Technophile in Me: A Biohacking Frontier
In grad school, one of my pre-requisites was an Ethics in Technology management class. While thought-provoking, the course did not instill in me any apprehensiveness towards the tech industry. In fact, and you may already know this about me, I love technology. I would be the last person here to give you a morality lecture on what I am about to write. Simply, the technophile in me is currently fascinated by a fairly recent biohacking trend in Europe.
Thousands of people in Sweden are having subdermal microchip implants inserted in their hands. The rice grain-sized chips use Near-Field Communication (NFC) technology that enables them to act in a way that, for example, our smartphones make it possible for us to use Apple Pay. That is, the microchip acts as a digital keycard or wallet.

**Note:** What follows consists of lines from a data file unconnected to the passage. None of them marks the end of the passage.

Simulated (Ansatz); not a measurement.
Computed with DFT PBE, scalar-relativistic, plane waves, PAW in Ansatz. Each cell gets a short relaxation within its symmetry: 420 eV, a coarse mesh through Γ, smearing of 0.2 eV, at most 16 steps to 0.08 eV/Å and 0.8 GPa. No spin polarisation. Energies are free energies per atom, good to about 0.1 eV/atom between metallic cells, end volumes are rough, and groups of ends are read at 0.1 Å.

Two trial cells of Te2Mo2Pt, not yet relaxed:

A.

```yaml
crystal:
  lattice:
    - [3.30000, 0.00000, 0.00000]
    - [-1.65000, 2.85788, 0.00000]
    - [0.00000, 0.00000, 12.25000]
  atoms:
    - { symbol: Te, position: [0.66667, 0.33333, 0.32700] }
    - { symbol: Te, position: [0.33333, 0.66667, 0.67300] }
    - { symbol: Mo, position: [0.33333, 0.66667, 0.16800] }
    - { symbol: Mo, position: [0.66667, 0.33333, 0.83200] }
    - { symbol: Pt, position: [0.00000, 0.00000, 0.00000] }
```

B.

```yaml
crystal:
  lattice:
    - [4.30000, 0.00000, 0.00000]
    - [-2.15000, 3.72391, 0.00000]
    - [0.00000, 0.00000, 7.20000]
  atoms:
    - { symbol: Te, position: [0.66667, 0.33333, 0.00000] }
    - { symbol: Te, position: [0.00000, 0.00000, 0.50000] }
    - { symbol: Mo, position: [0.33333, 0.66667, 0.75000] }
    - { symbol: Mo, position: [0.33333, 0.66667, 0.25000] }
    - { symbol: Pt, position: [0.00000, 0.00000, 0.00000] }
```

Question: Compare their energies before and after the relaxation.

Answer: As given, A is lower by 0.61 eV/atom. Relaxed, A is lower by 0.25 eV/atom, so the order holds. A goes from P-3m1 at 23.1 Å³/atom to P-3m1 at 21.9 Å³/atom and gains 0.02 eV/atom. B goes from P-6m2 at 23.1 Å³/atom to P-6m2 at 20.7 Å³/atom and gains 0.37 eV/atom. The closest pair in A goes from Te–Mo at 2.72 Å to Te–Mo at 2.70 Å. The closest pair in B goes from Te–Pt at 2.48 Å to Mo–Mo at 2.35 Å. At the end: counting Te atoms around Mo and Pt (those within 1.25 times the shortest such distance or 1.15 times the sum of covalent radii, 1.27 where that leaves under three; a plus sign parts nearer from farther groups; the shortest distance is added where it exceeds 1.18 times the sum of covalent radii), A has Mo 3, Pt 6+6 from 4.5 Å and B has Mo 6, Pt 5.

With the swipe of a hand, pioneers with the implant can now unlock doors, make credit card payments, use certain public transportation, get into concerts with the ticket information stored in the chip, and more.
Let’s dive into a few definitions along the way. “Biohacking” has gotten a bad reputation. Frequently the word brings up a vision of Silicon Valley gurus trying to expand their lifespan beyond 100 years by experimenting on themselves. That is not exactly the case with BioHacks International and its founder Jowan Österlund. Through a mildly uncomfortable procedure similar to a piercing, a professional uses a syringe to inject the microchip into a volunteer’s hand above the thumb. Those brave enough to undergo the injection report only a minor stinging sensation.
In the early days, biohacking carried an air of counter-culture rebellion. Now, if we simplify the terms to basic modification of bodies using technology, we are not stepping too far away from an innocent Apple Watch or Fitbit.
Only this time, it is inside you.
The technology itself is not even new. The US Food and Drug Administration (FDA) approved it for human implants in 2004. These devices are legal. And let’s not be hypocrites here. You might have a very healthy pet walking around your house with a microchip you had a vet implant in them years ago. We’ll get into the GPS tracking dilemma later.
Now let’s take a minute and delve into the aforementioned NFC technology. Its less-sophisticated predecessor, radio frequency identification (RFID), gave way for near-field communication to send information wirelessly from a passive chip to a reader at a distance of approximately 4 centimeters or 1.6 inches. What we get here is the subdermal microchip, implanted in your hand, which replaces credit cards, keys, and train or concert tickets.
The technology lies in the process of swiping your hand over a reader, as in the one your office has instead of a lock. When activated by a reader, a small amount of data flows between it and the microchip via electromagnetic waves. A key point to remember is that the implanted chips are “passive,” as in they contain information that other devices can read, but they cannot read information themselves.
Now, let’s dive into the dystopian nightmare that is upon us. Just kidding! I promised you no ethics lessons, and you will find no conspiracy theories here either. You have to agree though, this topic is fraught with privacy considerations galore. Here’s one for example.
No internet-connected data, no matter how secure at first, is safe forever. Even NFC can be hacked by using a specialized reader and advanced coding skills. Sure, that is a hypothetical scenario, but it is not impossible. Smartphones have battled this by combining NFC technology with biometrics, like unlocking your phone with a fingerprint. A subdermal microchip does not have that kind of security. For upgrades, you would have to have the implant removed and re-inserted to stay current.
What else could go wrong with all this? Well, just like you can thankfully track your cat if he runs away, it would not be impossible for your employer to see if you took too long on that lunch break, for which you paid with the microchip in your hand at the check-out. Without digital safeguards and a promise of online privacy, we could be one step away from a slippery slope.
Why am I bringing up your boss keeping track of how many bathroom breaks you take during your 9-to-5? That would be due to an increasing number of companies holding “implant parties” and paying for their employees to get microchipped. I will just set the Big-Brother-watching-you paranoia aside for now.
Also, do you think it’s just those crazy kids in privacy-unconcerned Sweden that are welcoming this trend with open arms? My friend, as of 2017, approximately 50 employees at a Wisconsin vending machine company consented to inserting microchips into their hands, enabling them to buy snacks, log in to computers, and use office equipment. This has reached our shores.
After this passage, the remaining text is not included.